Wednesday, September 18, 2019

A chess player can burn up to 6,000 calories a day while playing in a tournament

Well that's interesting.

The human brain consumes approximately 20% of the energy the body produces. I have occasionally wondered whether a brain thinking hard consumes measurably more energy than a brain daydreaming. Conceptually it sort of makes sense that it would but there numerous attributes which would likely confound that easy assumption.

But perhaps I am on to something but through a different mechanism than I was assuming.

From The grandmaster diet: How to lose weight while barely moving by Aishwarya Kumar.
The 1984 World Chess Championship was called off after five months and 48 games because defending champion Anatoly Karpov had lost 22 pounds. "He looked like death," grandmaster and commentator Maurice Ashley recalls.

In 2004, winner Rustam Kasimdzhanov walked away from the six-game world championship having lost 17 pounds. In October 2018, Polar, a U.S.-based company that tracks heart rates, monitored chess players during a tournament and found that 21-year-old Russian grandmaster Mikhail Antipov had burned 560 calories in two hours of sitting and playing chess -- or roughly what Roger Federer would burn in an hour of singles tennis.

Robert Sapolsky, who studies stress in primates at Stanford University, says a chess player can burn up to 6,000 calories a day while playing in a tournament, three times what an average person consumes in a day. Based on breathing rates (which triple during competition), blood pressure (which elevates) and muscle contractions before, during and after major tournaments, Sapolsky suggests that grandmasters' stress responses to chess are on par with what elite athletes experience.

"Grandmasters sustain elevated blood pressure for hours in the range found in competitive marathon runners," Sapolsky says.

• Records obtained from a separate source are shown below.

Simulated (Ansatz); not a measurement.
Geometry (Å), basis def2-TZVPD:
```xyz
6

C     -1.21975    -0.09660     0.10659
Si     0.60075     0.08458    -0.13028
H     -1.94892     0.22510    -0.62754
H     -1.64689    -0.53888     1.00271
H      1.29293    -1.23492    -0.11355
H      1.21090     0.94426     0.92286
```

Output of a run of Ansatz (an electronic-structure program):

It all combines to produce an average weight loss of 2 pounds a day, or about 10-12 pounds over the course of a 10-day tournament in which each grandmaster might play five or six times. The effect can be off-putting to the players themselves, even if it's expected. Caruana, whose base weight is 135 pounds, drops to 120 to 125 pounds. "Sometimes I've weighed myself after tournaments and I've seen the scale drop below 120," he says, "and that's when I get mildly scared."

[snip]

Grandmasters in competition are subjected to a constant torrent of mental stress. That stress, in turn, causes their heart rates to increase, which, in turn, forces their bodies to produce more energy to, in turn, produce more oxygen. It is, according to Marcus Raichle, a neurologist at Washington University in St. Louis, and Philip Cryer, a metabolism expert at the school, a vicious, destructive cycle.

Meanwhile, players also eat less during tournaments, simply because they don't have the time or the appetite. "The simple explanation is when they're thinking about chess, they're not thinking about food," says Ewan C. McNay, assistant professor of psychology in the behavioral neuroscience program at the University of Albany.

Stress also leads to altered -- and disturbed -- sleep patterns, which in turn cause more fatigue -- and can lead to more weight loss. A brain operating on less sleep, even by just one hour, Kasimdzhanov notes, requires more energy to stay awake during the chess game. Some grandmasters report dreaming about chess, agonizing over what they could have done differently for hours in their sleep, and waking up exhausted.
The effect size is surprisingly large, but it seems plausible.